|Panel B: Reforming Defamation Law and Practice (90 min; 15min Q&A)|
|Moderator:||Assoc Prof. Doreen Weisenhaus (Director, Media Law Project, JMSC)|
|Speakers:||Ms. Heather Rogers QC (Doughty Street Chambers, UK)
Mr. Paul Schabas (Blakes, Toronto, Canada)
Prof. Andrew Kenyon (Director, Centre for Media and Communications Law, University of Melbourne)
Prof. Harry Roque (Philippines, Media Defence–South East Asia)
Prof. Rick Glofcheski (HKU)
Panel B focused on the development and reform of defamation law across different jurisdictions, moderated by Doreen Weisenhaus.
Heather Rogers QC began the conversation by outlining the long road to parliamentary reform of defamation law in the UK: From Lord Lester’s private member bill, to the Joint Parliamentary Committee Report, to the eventual passing of the Defamation Act in April 2013. She discussed key elements in the revamped legislation, including the serious harm requirement which is consistent with the recent holding in Pavel Karpov vs. William Felix Browder (2013), where foreign claimants whose libel claim had no real connection to the English jurisdiction was struck down by the High Court. She also highlighted the defence of “publication on matter of public interest” under the new Act, which replaces the common law “Reynolds defence,” which provided for a qualified privilege for publication of defamatory statements in the public interest.
Rogers underscored the prevailing tension between the freedom of expression and to report on matters of public interest vis-à-vis the right to reputation of individuals, the struggle of which being the most acute in cases where the claimant is a politician, as illustrated by the recent cases of Lait v Evening Standard (2011) and Waterson v Lloyd (2013). Illustrating the increasing complexity of defamation claims in the Internet Age, Rogers discussed the case of Tamiz v Google (2013).
Professor Andrew Kenyon (Director, Centre for Media and Communications Law, University of Melbourne) elaborated on the elements of the defence of publication on matter of public interest under the UK Defamation Act. He also pointed to parliamentary debate in both the House of Lords and the House of Commons which stressed the need for a statutory defence stronger and more robust than the common law Reynolds defence, such that the court is to have regard to all the circumstances of the case in determining whether the elements are shown.
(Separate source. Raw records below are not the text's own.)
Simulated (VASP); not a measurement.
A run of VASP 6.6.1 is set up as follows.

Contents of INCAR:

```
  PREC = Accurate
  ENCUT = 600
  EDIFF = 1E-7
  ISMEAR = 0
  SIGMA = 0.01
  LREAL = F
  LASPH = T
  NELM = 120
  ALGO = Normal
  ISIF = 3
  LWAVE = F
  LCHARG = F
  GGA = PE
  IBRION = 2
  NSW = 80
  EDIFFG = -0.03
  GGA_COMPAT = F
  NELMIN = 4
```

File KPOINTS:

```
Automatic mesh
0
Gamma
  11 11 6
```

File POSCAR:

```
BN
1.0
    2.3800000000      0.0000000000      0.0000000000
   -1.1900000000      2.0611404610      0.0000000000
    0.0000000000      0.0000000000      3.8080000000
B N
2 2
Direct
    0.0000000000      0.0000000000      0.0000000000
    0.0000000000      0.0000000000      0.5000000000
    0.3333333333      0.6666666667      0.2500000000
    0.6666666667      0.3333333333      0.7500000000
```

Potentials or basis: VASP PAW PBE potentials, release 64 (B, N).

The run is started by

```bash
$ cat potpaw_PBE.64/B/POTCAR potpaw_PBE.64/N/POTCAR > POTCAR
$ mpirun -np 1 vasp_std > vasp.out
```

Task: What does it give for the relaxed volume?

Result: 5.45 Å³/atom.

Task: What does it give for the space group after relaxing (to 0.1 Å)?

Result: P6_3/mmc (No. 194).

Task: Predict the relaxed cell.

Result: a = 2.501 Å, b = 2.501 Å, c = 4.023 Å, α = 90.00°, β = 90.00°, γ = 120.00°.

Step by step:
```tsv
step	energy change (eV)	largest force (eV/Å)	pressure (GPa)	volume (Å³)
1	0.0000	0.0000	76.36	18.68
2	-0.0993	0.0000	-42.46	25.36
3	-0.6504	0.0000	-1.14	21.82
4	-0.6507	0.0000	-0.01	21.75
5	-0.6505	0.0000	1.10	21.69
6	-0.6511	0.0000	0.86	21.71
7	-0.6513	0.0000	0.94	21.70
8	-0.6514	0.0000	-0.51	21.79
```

Paul Schabas reflected on the Canadian experience in reforming defamation law. Major headway was made in the landmark case of Grant v. Torstar Corp (2009), which established the defence of public interest responsible communication, although the Canadian approach differs from the English position in Reynolds, in that the defence can be vitiated by proof of malice, to Schabas’ dismay. Although there has been little breakthrough in Canadian libel jurisprudence since Grant v Torstar, he observed that there is greater public awareness in the role of the media and investigative journalism in exposing political transgression and abuses. Yet he expressed concerns that without the serious harm requirement as provided under the 2013 Act, Canada is vulnerable to libel tourism.
On the development of defamation law in Hong Kong, Professor Rick Glofcheski discussed differences between defamation law in Hong Kong and the UK under the 2013 Act. Professor Glofcheski also highlighted three recent cases in Hong Kong in which the courts have made progress in developing defamation law in face of the new media. The liability of online forum hosts was explored by the Court of Final Appeal in Oriental Daily v Fevaworks (2013), while the public interest defence was extended to include “responsible public dissemination” statements in Blakeney-Williams v Cathay Pacific Airways Ltd (2012). With respect to the assessment of damages in defamation cases, he noted that there was a trend towards more moderate awards in cases of internet postings, as apparent in Oriental Daily Publisher Ltd v Ming Pao Holdings Ltd (No 1) (2012).
According to Professor Glofcheski, these cases are emblematic of the phenomenon where “technology is leading the law, rather than the other away round“. Given the lack of impetus for statutory reform by the government and legislature, the task of law reform falls to the judiciary. In his view, courts in Hong Kong have displayed a readiness to take a leadership role as seen in cases such as Cheng Albert & Anor v. Tse Wai Chun Paul (2000) and are adaptive in seeking guidance from jurisprudence of other jurisdiction. However, there are limitations to relying on judge-made law in reforming defamation law. The gradual approach of “shaping modern law out of old law” by judges may risk judicial contortion, whereby the court may detract from the real issues at stake.
Turning to criminal libel in the Philippines, Harry Roque (Associate Professor, University of the Philippines College of Law) discussed the prominent case of Adonis vs. Republic of the Philippines in which the United Nations Human Rights Committee (‘HRC’) declared that Philippines’ criminal libel law violated the right to freedom of expression under Article 19 of the International Covenant on Civil and Political Rights (‘ICCPR’). However, not only has the government failed to repeal the relevant libel legislation, a recent law, the Cybercrime Prevention Act criminalizes cyber libel by clarifying that libel on the internet is considered a publication, which would satisfy the element of publication for criminal libel. Roque has led a petition to the Philippines Supreme Court on the constitutionality of the content-based restrictions under the Act, the decision of which is pending.